The quote in the essay title seems to be an abbreviated version of this longer quote from Tim Crane:
"[I]t seems nomologically possible that many very different token physical entities could all be in the same type of mental state. So the type-identity theory is far too strong to be empirically plausible. But the token identity theory, on the other hand, seems too weak to be satisfactory — for what explains why these mental tokens are identical with these physical tokens? A solution to the mind-body problem is supposed to give an illuminating answer to the question of the relation between the mental and the physical. But it is hard to see how the token identity theory can do this."(1)
Of course it does not matter where the essay's title quote truly came from, since this longer Tim Crane quote accurately captures the point of the statement.
In contemporary philosophy of mind, "physicalism" is the doctrine that all that exists, is just the physical -- the purview of the physical sciences(2). Minds and conscious experience are based on, and can be explained by, physical properties. Physicalism maintains that mental phenomena -- the "how it feels", the qualia, propositional attitudes, and all the conscious experiences -- are the products of physical properties of physical existents. (Physicalism is also called "materialism". But "physicalism" is often preferred because of its relation to "physical sciences", and because the physical sciences often deal with the "immaterial" -- concrete things like forces and fields, and abstract things like numbers and phase-spaces.)

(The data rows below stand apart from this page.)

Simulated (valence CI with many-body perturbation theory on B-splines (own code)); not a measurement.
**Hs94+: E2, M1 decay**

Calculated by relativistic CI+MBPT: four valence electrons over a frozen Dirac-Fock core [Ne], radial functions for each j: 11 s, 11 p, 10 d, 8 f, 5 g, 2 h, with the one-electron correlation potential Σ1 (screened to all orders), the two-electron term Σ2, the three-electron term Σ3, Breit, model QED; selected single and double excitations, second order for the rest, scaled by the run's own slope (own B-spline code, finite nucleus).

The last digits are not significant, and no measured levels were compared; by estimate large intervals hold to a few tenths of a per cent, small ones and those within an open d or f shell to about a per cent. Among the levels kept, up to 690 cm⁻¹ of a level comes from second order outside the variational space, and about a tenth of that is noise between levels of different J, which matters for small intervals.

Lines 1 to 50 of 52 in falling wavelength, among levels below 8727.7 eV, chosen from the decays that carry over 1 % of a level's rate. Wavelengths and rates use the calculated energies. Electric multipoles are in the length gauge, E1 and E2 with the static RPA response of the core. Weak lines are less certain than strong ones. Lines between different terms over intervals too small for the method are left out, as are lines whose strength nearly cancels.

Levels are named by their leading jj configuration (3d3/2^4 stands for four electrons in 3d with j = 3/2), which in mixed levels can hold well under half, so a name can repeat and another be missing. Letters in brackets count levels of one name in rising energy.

The type-identity theory of mind-brain physicalism (also known as reductive materialism) asserts that mental phenomena (properties, events, processes, states, etc.) can be grouped into types (or kinds) and that these can be identified with types (or kinds) of physical phenomena in the brain.(3) Type-identity theories maintain that any particular kind of mental phenomena is a particular kind of physical phenomena. Where the "is" here is to be understood as strict logical identity. More formally:
For every mental event/property/state M, there exists a physical event/property/state P such for all events/properties/states X, X instantiates M if and only if X instantiates P.
The classic example in the literature is the supposed identity between the mental type of phenomena labelled "pain" with the physical type of brain phenomena labelled "c-fiber firing". According to the type-identity theory, other mental phenomena will turn out, on investigation, to be nothing more than particular kinds of neuron firing patterns in the brain.
The type-identity theory was developed by U.T. Place, Herbert Feigl, J.J.C. Smart, and D.M. Armstrong in the 1950's and 1960's in response to problems perceived with the Behaviorist approach to understanding the mental(4). The classic development of the mind-brain type-identity theory was by D.M. Armstrong in his 1968 book A Materialist of the Mind.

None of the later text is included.